This is poetry by a mellow Pritish Nandy, a man who thinks he’s aged.
Sandipan Deb Sandipan Deb | 09 Jun, 2010
This is poetry by a mellow Pritish Nandy, a man who thinks he’s aged.
How do you classify Pritish Nandy? He is a poet, a painter, a journalist, a politician, television personality, film producer and bon vivant. Some years ago, when I asked him why he was trying to buy the Kolkata football club Mohammedan Sporting, he replied: “I am a Rajya Sabha MP from Shiv Sena, the supposedly Hindu fundamentalist, so I thought it would be fun.” But my guess is he will be primarily remembered—and more importantly, want to be remembered—as a poet, one of the brightest of his generation.
Why did he choose to write in English rather than his native Bengali? For, he is one of those rare Bengalis who can speak at length in his native tongue without using a single English word or phrase, and one knows that he has translated the works of several leading Bengali poets. But it is, of course, so much the better that Nandy chose English, thus letting a larger audience have access to his poetry.
After over two decades of silence, Nandy returns with a volume of original poems, an important literary event by any standard. But this time, the tone is bleak and wistful: ‘Three dogs and you./ A few children too./ Books, poems, works of art,/ a few familiar trees down the road./ Love letters written on the wind/ These are all I call my own/ Apart from those dark dreams that keep me awake at night.’
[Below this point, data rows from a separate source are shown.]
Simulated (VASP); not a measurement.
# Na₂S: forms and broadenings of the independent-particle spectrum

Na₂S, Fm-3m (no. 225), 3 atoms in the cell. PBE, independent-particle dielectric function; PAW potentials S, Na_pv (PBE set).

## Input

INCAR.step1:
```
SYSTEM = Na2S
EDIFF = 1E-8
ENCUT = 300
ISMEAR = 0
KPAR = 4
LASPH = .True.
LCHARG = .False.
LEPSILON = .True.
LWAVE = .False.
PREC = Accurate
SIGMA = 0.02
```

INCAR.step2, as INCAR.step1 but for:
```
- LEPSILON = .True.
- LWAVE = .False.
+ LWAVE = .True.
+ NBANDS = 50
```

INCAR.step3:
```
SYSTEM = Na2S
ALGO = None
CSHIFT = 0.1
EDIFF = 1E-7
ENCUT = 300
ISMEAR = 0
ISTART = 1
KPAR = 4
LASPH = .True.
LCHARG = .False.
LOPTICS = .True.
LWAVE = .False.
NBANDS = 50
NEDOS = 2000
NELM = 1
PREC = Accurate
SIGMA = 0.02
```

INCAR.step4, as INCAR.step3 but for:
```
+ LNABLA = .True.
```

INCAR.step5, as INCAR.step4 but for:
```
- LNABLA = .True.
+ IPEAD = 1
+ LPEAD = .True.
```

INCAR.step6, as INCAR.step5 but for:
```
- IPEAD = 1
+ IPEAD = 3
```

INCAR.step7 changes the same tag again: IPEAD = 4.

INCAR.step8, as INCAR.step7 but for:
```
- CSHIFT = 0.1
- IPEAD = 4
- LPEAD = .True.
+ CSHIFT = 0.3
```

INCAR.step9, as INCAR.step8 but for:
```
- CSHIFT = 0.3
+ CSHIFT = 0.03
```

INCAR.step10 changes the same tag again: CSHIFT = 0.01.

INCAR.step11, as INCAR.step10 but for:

So I see myself in your eyes,/ my country:/ an ageing Kayasth/ who speaks English/ in a Bengali accent and/ can never get his genders right/ in Hindi.’ ‘The sky is not the right blue. It never was./ The forests are not the right green./They never were./Every colour changes every day./Every street rewinds every way./ Everywhere I go, I always stray.’
Is it age? Because this is a mellower Nandy, apparently humbled by life, introspective and nostalgic (‘Shall I ever find you again,/ my country, my childhood, the streets/ I grew up on, the soft sunlight/ trapped outside the window grills,/ the smell of urine-soaked streets/ in the rain?’). A profound sense of loss underpins many of the poems: ‘I knew you once as me./ Today, you are you/ and what we see and share/ is an unfamiliar territory/ marked by time.’
Throughout Again, time is an omnipresent character, corrupting, deleting, making hearts yearn. The anger of youth has been replaced by a not-quite-quiet acceptance that is moving. This is poetry by a man who thinks he has grown old. But who will ever believe that of Nandy?